In 1980, at the peak of the stagflation-inspired tax revolt that had started in California, voters in Massachusetts approved a ballot initiative called Proposition 21/2. The statute capped local property taxes at 2.5% of real value of taxable property and also capped the annual growth in local tax levies at 2.5%.

At the time that Proposition 21/2 was enacted, Bay State residents were paying property taxes — as a percentage of their personal income — that were 71% above the national average. By 1997, the rate was only 9% higher.

This wasn’t a case of simply shifting the tax burden to other areas. In 1980, Massachusetts’s residents paid the second-highest state and local income taxes in the nation. In 2007, the state ranked 28th in the nation.

All the while, Massachusetts has maintained what many believe to be the best public education system in the country. As E.J. McMahon of the Manhattan Institute noted, its students in 2007 out-performed the rest of the nation on three of four National Assessment of Educational Progress exams and tied for first on the fourth.

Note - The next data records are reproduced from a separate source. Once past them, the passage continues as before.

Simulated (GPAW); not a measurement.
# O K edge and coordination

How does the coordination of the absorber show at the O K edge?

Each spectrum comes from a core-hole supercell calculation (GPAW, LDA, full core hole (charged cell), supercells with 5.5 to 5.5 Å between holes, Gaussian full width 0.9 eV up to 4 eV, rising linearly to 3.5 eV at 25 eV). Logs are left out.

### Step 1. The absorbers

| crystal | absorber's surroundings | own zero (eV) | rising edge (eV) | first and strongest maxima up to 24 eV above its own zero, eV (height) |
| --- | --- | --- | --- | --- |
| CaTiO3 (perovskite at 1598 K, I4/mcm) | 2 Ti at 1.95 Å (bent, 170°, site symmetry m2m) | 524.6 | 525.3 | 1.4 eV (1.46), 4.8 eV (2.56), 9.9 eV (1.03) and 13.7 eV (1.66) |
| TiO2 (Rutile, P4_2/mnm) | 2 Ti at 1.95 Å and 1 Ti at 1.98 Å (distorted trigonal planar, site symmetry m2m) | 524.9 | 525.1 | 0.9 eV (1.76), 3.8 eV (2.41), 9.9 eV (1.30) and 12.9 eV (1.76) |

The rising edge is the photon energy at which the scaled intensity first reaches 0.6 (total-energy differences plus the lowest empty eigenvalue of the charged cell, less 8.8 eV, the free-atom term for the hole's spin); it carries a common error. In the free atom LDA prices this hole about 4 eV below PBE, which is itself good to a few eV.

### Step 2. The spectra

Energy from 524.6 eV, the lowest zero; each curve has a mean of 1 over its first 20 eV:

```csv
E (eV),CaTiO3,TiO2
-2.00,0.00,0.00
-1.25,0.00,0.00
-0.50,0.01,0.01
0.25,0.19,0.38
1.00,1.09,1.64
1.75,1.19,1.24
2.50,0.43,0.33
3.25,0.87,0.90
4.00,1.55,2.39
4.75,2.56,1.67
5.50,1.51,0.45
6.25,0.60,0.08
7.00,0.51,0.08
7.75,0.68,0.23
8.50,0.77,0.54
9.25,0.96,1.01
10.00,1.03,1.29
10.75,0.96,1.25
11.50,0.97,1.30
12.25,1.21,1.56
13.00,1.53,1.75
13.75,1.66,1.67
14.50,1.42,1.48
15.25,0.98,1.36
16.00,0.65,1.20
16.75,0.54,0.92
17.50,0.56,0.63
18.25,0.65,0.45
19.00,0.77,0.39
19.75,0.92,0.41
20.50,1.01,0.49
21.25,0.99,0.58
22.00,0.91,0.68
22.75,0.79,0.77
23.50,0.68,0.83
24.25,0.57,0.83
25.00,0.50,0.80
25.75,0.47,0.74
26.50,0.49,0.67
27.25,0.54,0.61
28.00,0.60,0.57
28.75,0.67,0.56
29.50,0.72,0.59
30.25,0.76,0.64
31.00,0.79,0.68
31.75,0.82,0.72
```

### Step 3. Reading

Judging by these figures, it would seem that Proposition 21/2 worked; the state reined in taxes while its general economy and educational system thrived.

That’s the consensus of a New York State commission led by Nassau County Executive Thomas Suozzi, who is expected to release a report this week recommending that New York follow Massachusetts’s lead and impose a ceiling on local school property tax increases. The Suozzi commission is expected to call for capping annual tax growth at 4%.

The success of Proposition 21/2 is the most powerful argument against the teachers unions and their allies in the Legislature, which explains why these critics have now made it their highest priority to deny the achievement of our eastern neighbor and portray Proposition 21/2 as a failure.

Lining up against the Suozzi commission with force, they are citing a report published last month by the liberal Center on Budget and Policy Priorities in Washington, D.C., that purported to expose the “hidden consequences” of the Massachusetts cap.

The center’s case amounts to two criticisms: the cap eroded local services and hurt poor people.

But as many other studies have noted, the cap brought about a much smaller reduction in local revenue than had been anticipated. Increased state aid made up much of the difference, along with local voter overrides and taxes generated by new construction.

“Proposition 21/2 had been predicted to force draconian cuts in local services. Legislative amendments and economic growth, along with voter approval of additional property taxes on a town-by-town basis, have altered that prediction, and the public seems very satisfied with the result. There has neither been any serious attempt to repeal it, nor to strengthen it,” wrote a Northeastern University political science professor, Bruce Wallin, in a 2004 analysis of the cap.

What the center calls an erosion of services is often just efficiencies. “Many communities now have more professional management. It has forced all to work smarter in how we manage scarce dollars,” the mayor of Northampton, a city in Western Massachusetts, told Jay Gallagher of the Gannett News Service last month.

The center argues that the cap is unfair because rich communities can afford to vote for an override and tax themselves at higher rates. But the poorer areas have the same override power as the wealthier districts. If they opt for lower taxes over greater services, that’s their choice.

The best case against the cap goes as follows: Localities would cry out for more state aid to make up lost revenue. Albany would extend its hand, but at the same time, use its other hand to pick the pockets of New York City residents by raising income taxes on the state’s highest earners. The cap would then be nothing more than an excuse for Albany to soak the rich and funnel more of the city’s wealth to rest of the state.

The scenario is plausible — especially if voters oust the Senate Republicans from power this fall — but I see it as an argument in favor of a cap. When districts come to Albany hat in hand, Governor Paterson and lawmakers have a choice of either raising taxes or finding another way to come up with the money.

They can raise cash by squeezing other parts of the budget or tackle the source of the problem by repealing labor contract, pension, and other mandates that drive up the cost of government services.

Either way, the Legislature would be held accountable. Without a cap, accountability is so diffuse that voters don’t know whom to blame for their high taxes. A cap prevents the state from the passing the buck to localities and forces lawmakers and the governor to take responsibility for fiscal decisions.

Over the long run, the dynamic benefited Massachusetts. “In a broad sense, then, Proposition 21/2 has produced some centralization in the financing of local governments … but it also produced the ultimate in decentralization — voter control over local property tax increases,” Mr. Wallin wrote.

It sounds like common sense, which is why Albany is likely to ignore Mr. Suozzi. The county executive, who many believe is considering another run for governor in 2010, should know that voters are paying attention.